We are concerned about the level of strategic oversight DFID has over business engagement activities and the lack of clear targets for this portfolio. Our findings show that DFID needs to do more to translate its high level ambition into detailed operational plans with a clear focus on poverty reduction.

We examined DFID’s work with business at an early stage. They have clearly stated their intention to work more with business and there are great potential benefits for the poor from this collaboration. We are concerned, however, about how DFID will translate these goals into practical actions without more strategic oversight of business engagement activities and without concrete targets. Our recommendations address these issues and, if taken forward, we expect to see increased benefit for people living in poverty.

As a result of our findings, we have given a rating of Amber-Red.


Recommendation 1: DFID should translate its high level strategies for business engagement into detailed operational plans which provide specific guidance on business engagement with a focus on the poor.

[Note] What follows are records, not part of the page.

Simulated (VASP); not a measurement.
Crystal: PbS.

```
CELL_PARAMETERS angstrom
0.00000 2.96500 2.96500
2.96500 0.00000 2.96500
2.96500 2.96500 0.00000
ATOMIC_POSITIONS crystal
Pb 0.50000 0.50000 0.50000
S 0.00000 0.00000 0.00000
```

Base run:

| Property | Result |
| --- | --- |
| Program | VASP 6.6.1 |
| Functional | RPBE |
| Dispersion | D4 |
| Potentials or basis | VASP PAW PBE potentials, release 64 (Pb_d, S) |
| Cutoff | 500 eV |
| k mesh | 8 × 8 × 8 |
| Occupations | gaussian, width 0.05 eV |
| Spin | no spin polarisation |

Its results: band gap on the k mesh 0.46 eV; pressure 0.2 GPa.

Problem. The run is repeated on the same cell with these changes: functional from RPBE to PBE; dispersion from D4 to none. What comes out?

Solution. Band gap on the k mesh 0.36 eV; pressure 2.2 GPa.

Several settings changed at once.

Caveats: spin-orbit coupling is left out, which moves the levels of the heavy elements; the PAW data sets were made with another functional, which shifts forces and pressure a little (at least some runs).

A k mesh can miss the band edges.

Recommendation 2: DFID should ensure better linkages between centrally-managed programmes and country offices for business in development, including Loans, Equities and Guarantees (LEG).

Recommendation 3: DFID should pull together, synthesise and disseminate management information across all departments, including for LEG, to improve management and ensure learning is captured and used to improve performance.

Recommendation 4: DFID should add suitably experienced members to its Investment Committee to enable sufficient strategic oversight of all components of its LEG portfolio.

Recommendation 5: DFID should reassess how it appraises, monitors and evaluates its engagements with business to ensure fitness for purpose and a sharper focus on the poor.